I am sure <20% of the apps on my phone originate with Android as well, but we still call the userland "Android" because of all the libraries, systems, services and utilities on top of Linux which make the OS what it is.
Even if we accept your premise that all software and applications running on Linux is the "userland", most of that software still uses the GNU GPL, making it "GNU" software in that sense (or at least GNU related). GNU is not a company with a trademark, it is more of a philosophy around software development and licensing.
Linux (the kernel) is an amazing piece of engineering. Android, on the other hand, is a hideously convoluted mess.

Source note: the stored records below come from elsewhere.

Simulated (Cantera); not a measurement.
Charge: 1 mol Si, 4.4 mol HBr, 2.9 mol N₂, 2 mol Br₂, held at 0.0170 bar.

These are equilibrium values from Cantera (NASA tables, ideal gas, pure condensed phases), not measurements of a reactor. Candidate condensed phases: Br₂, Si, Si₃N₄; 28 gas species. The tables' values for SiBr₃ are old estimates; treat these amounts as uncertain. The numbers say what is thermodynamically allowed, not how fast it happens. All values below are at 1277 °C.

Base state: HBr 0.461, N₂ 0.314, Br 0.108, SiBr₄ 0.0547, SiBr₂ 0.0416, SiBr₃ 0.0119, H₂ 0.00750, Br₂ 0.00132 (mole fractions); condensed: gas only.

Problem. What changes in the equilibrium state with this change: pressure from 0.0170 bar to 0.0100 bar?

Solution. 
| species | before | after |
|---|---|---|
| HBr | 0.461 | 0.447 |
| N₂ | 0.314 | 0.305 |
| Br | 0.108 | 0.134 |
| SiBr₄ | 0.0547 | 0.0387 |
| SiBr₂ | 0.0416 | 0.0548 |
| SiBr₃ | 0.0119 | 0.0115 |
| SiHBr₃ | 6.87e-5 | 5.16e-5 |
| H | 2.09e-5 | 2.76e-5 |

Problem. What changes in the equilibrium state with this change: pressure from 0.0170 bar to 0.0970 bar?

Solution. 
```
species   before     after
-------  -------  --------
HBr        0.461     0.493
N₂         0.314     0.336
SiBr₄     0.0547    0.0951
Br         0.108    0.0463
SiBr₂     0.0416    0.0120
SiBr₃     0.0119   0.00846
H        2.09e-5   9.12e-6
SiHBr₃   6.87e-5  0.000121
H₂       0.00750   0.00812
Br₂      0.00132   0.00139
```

An OS that can only be "flashed", not merely updated incrementally? Obfuscated EFS data that's strewn all over multiple filesystems, and impossible to fully locate and backup (resulting in bricked devices when you don't)? Filesystems that can't be mounted as mass storage, but are only accessible via weird protocols like MTP? Nasty hacks needed to move apps from one storage device to another, and even then only partially, where not all apps are even "compatible" with being moved at all (and "paid apps" that apparently can't be installed as system apps)? Modem drivers with a hard dependency on specific builds of the bootloader (WTF?!?!)? A phone that takes three times longer to boot than a fully-loaded PC? The list goes on.
Not that other mobile OSes are any better, they're all junk yards of non-standard contraptions stuck together with duct tape, designed solely for the purpose of inhibiting the user's freedom and herding them into the vendor's walled garden.